Campaigners have reacted angrily to guidance from the Chief Rabbi that parents should not have to be made aware if their child comes out as trans.
The guidance from the Chief Rabbi’s Office has stated that any information about staff or pupil gender identity should be kept confidential and not disclosed to anyone – including parents – because teachers or those in positions of responsibility away from the family home would not know how they would react.
A spokesman for the Chief Rabbi stressed that the advice related only to disclosures about gender identity and not things such as a change of name or pronouns, a national newspaper reported. But campaigners said they were “shocked by this attack on families” by the religious leader and claimed the guidance was contrary to basic safeguarding principles.
READ MORE: Schools are keeping kids’ trans identities from their parents
Rishi Sunak has previously said that “parents must be able to know” what is going on in schools and that he was concerned that teachers were not contacting families when a child began to question their gender at school.

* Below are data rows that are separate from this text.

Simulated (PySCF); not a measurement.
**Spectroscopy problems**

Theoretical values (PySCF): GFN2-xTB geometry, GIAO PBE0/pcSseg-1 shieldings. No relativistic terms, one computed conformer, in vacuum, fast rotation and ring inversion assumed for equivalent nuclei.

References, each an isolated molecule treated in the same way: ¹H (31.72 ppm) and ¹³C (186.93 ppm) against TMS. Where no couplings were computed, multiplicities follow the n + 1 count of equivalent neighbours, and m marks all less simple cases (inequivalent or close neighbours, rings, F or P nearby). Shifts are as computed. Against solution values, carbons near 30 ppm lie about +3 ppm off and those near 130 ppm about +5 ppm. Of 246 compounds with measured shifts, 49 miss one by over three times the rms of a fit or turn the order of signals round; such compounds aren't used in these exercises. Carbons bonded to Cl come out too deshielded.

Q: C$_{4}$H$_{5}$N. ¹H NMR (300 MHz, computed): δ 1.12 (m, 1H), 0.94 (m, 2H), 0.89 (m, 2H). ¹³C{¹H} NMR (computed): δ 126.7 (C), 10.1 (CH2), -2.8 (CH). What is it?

It comes ahead of long-awaited government rules that it is understood will say that families must be informed if a child asks to change their names or uniform. The Department for Education is to publish instructions on gender issues before school breaks up for the summer.
The Chief Rabbi’s Office said it would review its own guidelines once the DfE had published its document. A spokesman said that the Chief Rabbi was not advocating “withholding important information about students’ lives from parents”.
However, in a section marked “safeguarding and confidentiality” in a publication titled The Wellbeing of LGBT+ Pupils: A Guide for Orthodox Jewish Schools first released in 2018, it said “all staff should be clear that a pupil coming out is not a safeguarding issue”.
The publication, produced alongside Jewish LGBT charity KeshetUK, added: “Like any other personal information, any information about staff or pupil sexuality or gender identity should be treated as confidential. Unless there is a risk of harm, this should not be disclosed to anyone, including their parents.
“Making a pupil’s parents aware of their child’s sexuality and gender identity can itself be a safeguarding risk, particularly as the school cannot know how parents or carers might react.” If a pupil said they were at risk of harm through the reaction of others, the “safeguarding lead” should be informed, it said.
It also discussed training staff on what to do if a child “came out” to them, adding they should not disclose it to anyone — “especially their family or teachers who they may not wish to tell”.
A report by the Policy Exchange found that schools were routinely not informing parents when a child was questioning their gender. It said: “The law and the safeguarding principles based upon it is very clear: unless the contrary is shown, parents should always be involved with regard to a child’s welfare.”
The Telegraph yesterday reported that Tanya Carter, of Safe Schools Alliance, said that the Chief Rabbi’s advice ran counter to basic safeguarding principles. “Once again we are stunned at the poor understanding of safeguarding from people who should know better,” she told the publication. “It is the basis of safeguarding that all adults in a child’s life need to be working together for the benefit of that child.”
“The only exception to the rule of speaking to the parents would be if you felt that speaking to the parents would place the child in danger, in which case you need to follow your safeguarding procedures. We are really shocked by this attack on families by the Chief Rabbi.”
A spokesman for the Chief Rabbi’s Office said: “It is certainly not the case that our guidance advocates withholding important information about students’ lives from parents. Parents are unquestionably the primary guardians of their children’s welfare and it would be irresponsible for a school to regard them as anything else, unless there are specific safeguarding concerns.”
They added: “It could be harmful for a teacher to share details with a parent before the child is ready to do so. Teachers must of course communicate with parents but think carefully about how and when this is done.”